Saturday, March 10, 2012

breaking barriers


Your task is not to seek for love, but merely to seek and find all the barriers within yourself that you have built.

Rumi









Painting of Shiva and Parvati with their son
the remover of obstacles, Ganesh, by painter
Anand from Mysore.


A friend just posted a good question: why do we hold on to the barriers that keep us from love when all we want is to love and be loved?

Instantly I thought, "Yah! WHY is that?" It seems crazy or silly or just plain old stupid! And yet I know it's just not that simple. If something is there--and barriers often are--then there's a reason for it.

It made me think of part of today's discussion at my class at Yoga Philippines. I cited the Gita, how Krishna urges Arjuna not to be attached to the results of his actions, but instead to act according to his dharma with the appropriate effort.

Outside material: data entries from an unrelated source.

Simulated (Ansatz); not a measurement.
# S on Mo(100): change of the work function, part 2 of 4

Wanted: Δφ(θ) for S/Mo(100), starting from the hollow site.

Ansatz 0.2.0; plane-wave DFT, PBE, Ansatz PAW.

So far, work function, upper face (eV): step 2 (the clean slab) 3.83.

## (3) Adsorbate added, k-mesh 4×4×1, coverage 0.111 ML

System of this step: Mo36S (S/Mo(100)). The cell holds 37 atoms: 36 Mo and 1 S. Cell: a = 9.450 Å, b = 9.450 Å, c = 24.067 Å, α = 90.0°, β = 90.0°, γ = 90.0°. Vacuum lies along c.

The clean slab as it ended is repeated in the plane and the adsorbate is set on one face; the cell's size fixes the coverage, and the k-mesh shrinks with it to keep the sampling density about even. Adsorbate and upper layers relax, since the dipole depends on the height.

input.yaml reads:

I get into these patterns of thought: I want love, I want to be in love, I want to love someone. And yet, the barriers are there: walls need to be scaled, crocodile infested waters and miles of booby trapped terrain need to be crossed, before some other seemingly random obstacle comes into view.

But it's actually not that random. As Rumi puts it, I am the architect of my own mad labyrinth, my issues, my house of mirrors. And it is my job to dismantle it, take it down, to swing a giant wrecking ball to it. That is the act of love: creation out of the destruction of all other hindrances.

What I suspect is this: when the walls are down, love will simply be everywhere. Without the blockages, love will flow freely. It is not a question of finding love, but recognizing that it simply is all pervasive, and the only thing that is keeping us from swimming in oceans of it, inhaling it into our lungs with every breath, living in love, is ourselves.


Thursday, March 1, 2012

don't underestimate the heart











It's all I have to bring to-day.
This, and my heart beside,
This, and my heart, and all the fields,
And all the meadows wide.
Be sure you count, should I forget,--
Some one the sum could tell,--
This, and my heart, and all the bees
Which in the clover dwell.

--Emily Dickinson


I always forget the weight and breadth of my own heart. I consider it so little sometimes. And I know I'm not the only one. We so little understand/utilize/cultivate the sheer power of our heart center.

Above is such a gem of a poem from Miss Dickinson. At first the heart seems trivial in her poem, just something that is thrown in. Then she seems to say, tough it may seem small, it is so very expansive. Offering it may seem like a tiny gesture, but it is really a gigantic one because it makes whatever we "have to bring to-day" greater, first fields then meadows. It grows exponentially with love. It is filled with the generative power of nature.

If you have bees, you have honey! If you do things with a whole heart, the entire world will open up to you!